How do we reason about testimony in an information-rich world?

This page contains information from the following manuscripts:

Yousif, S. R., Aboody, R., and Keil, F. C. (2019). The illusion of consensus: A failure to distinguish between ‘true’ and ‘false’ consensus. Psychological Science. picture_as_pdf

As academics, we encounter a dizzying amount of new information in many different fields of study; how could we possibly rationally interpret all of it at once? In one line of work, I reveal a subtle but crucial fallacy made when interpreting information across sources — namely, that individuals more heavily weight information that is merely repeated, as opposed to genuinely corroborated. We discuss the implications of this work in a social context of social media and disinformation, but there are also implications for our own knowledge: do we overweight the value of highly cited studies, for example, independent of that study’s replicability?

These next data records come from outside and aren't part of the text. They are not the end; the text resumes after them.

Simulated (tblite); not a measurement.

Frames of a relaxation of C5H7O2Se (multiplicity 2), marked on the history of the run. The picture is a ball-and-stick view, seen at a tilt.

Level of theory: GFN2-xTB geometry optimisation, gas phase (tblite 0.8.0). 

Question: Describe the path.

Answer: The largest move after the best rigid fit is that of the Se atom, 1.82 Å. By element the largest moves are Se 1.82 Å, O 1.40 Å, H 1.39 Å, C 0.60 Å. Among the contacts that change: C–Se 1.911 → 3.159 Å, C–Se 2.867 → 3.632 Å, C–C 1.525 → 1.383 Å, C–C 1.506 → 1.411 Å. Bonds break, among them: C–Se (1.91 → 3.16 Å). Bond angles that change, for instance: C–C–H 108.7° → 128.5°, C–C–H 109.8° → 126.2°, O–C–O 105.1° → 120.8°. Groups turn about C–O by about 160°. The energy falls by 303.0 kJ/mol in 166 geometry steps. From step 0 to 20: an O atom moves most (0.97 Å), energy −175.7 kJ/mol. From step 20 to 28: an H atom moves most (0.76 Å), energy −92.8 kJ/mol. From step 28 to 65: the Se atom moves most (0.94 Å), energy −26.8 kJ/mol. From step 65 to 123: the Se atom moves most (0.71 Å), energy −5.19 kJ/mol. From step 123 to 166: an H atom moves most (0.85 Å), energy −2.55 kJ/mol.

To demonstrate this, we have subjects read articles about current events (e.g., about the state of the Japanese economy, or a piece of legislation in Switzerland). There are three conditions. Across all three conditions, subjects see one article that takes a negative stance on the issue, and that article cites a single source. In our 'true consensus' condition, subjects read four more articles that take a positive stance, each of which independently cites a unique source. In our 'false consensus' condition, subjects also read four more articles that take a positive stance (containing identical information as the true consensus condition), except that all of those articles cite a single source. Finally, in our 'no consensus' baseline condition, subjects read only a single additional article that takes a positive stance, and that article cites a single, unique source. You can see a schematic of the three conditions below.

Our central question is whether observers will properly discount information that is repeated. If true, we should expect that agreement with the affirmative position in the false consensus condition is lower than in the true consensus condition (and equal to that of the no consensus condition). But, in fact, we find that people are decieved by false consensus: they exhibit a reliable boost in agreement with the affirmative opinion when they encounter the same information repeated across multiple secondary sources. You can see our results from one experiment below.

(Hover to see the full distributions)

As you can see, observers greatly overweight the value of a false consensus. Importantly, we show that this cannot be explained by either (a) a failure to remember the source information, and (b) an explicit belief that false consensus is valuable (subjects still exhibit this effect even after explicitly stating that true consensus was superior to false consensus).

However, people do not always fall prey to this illusion of consensus: they are sensitive to some contexts when they should not value repeated information. For example, we ran an experiment where subjects were exposed to the same kind of design as above. However, the articles were not about current events, but about a bear sighting at a local high school. Here, what varied is how many unique people claimed to have seen the bear. And in this case, people rationally discounted false consensus (see results below). This suggests that people are still rationally interpreting the information they receive, and the 'illusion' of consensus therefore only applies to certain kinds of knowledge.